Yeah. Watching grass grow may be more interesting than Sunderland. Watching it die is not. Wait, maybe it is?
Posting this in a couple of threads because I think its relevant to a couple of different discussions we've been having: http://www.denverpost.com/kiszla/ci...set-soccers-version-peyton-manning?source=rss If that's the case, why was only TFC allowed to talk to Jozy's agent?
I get the impression TFC management played hardball with MLS as they had all the cards. My friend at MLSE indicates MLS is rather upset with TFC because of the way it went down.
i get the impression that since the "league" needed to use the tfc asset of defoe, to swap for jozy, that would have meant that any other team that wanted jozy would have had to "buy" defoe from tfc (ie compensate them for losing their asset and not getting back an asset of equal value). that is what the stuff ali c said about it being to expensive for rbny to get jozy made it sound like to me.

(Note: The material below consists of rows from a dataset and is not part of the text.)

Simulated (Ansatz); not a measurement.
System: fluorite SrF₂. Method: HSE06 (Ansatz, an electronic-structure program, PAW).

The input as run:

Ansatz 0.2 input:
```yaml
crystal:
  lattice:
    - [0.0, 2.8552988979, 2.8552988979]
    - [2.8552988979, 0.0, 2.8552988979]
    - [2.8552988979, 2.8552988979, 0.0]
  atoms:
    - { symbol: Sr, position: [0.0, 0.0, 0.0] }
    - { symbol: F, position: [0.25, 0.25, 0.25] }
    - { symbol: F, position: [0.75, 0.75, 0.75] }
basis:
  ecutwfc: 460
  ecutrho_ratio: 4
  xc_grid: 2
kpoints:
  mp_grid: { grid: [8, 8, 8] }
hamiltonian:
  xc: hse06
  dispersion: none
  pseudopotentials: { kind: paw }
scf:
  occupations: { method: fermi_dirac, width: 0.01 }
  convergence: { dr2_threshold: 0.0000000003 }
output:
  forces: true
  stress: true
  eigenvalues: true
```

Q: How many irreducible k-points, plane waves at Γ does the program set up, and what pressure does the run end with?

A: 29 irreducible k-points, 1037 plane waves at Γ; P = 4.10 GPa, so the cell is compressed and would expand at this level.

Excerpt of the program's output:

Not what I was saying - basically - MLS wanted to use allocation orders or blind draws or whatever. The fact that TFC had the leverage here, and used it, hasn't gone over well at MLS HQ.
DPs have quite regularly caused strain amongst the collective league HQ and those "biggest/richest" clubs who can and do afford the highest paid players in the league. But on the whole, the DP initiative is good and collectively well-liked by MLS -- the very business that created the initiative and has benefitted from it, even as it may in some ways work against and strain the league's single-entity-ness.
Well, yeah. Compared to the alternative (for MLS) a few high-priced DPs is way more tolerable. It's like the best of both worlds for them. They get the glamour and marketing oomph to draw more fans and better TV contracts without opening the floodgates of rosters filled with millionaires and wage bills above $30 million per team. Short of paying that kind of scratch, it's probably the best bang for the buck.
I could easily make a compelling argument - and I have on the related threads - that a hard cap set near the top of the actual spending by the richest clubs would be of a greater benefit than a mix of three $7M/Y and eight $250K/Y players. A TFC with two players in the $3M range - and none of Bradley, Altidore or Giovinco is worth more than that - and eight making $1M would be a far superior club for about a similar $15M-$17M outlay (TFC will spend close to $20M, btw). This will be a mix of sizzle and skill. What TFC has now is unlikely to be far different from the last season, with neither the sizzle nor the skill.
MLS prides itself on marketing. And trying to market a desirable product. Does the "DPs and others" approach work, or would something else work better? Hard to know. And hard to know what the league's real goals are -- and if there are business challenges and realities that cause conflicts between "building the best teams" and "building the best and most-sustainable business entity." Eventually, I think those two will intersect, but for now the business/marketing decisions are continuing to win out within the single-entity ahead of the competitive concerns of how MLS teams can always/consistently beat the likes of Pachuca or Saprissa or whomever.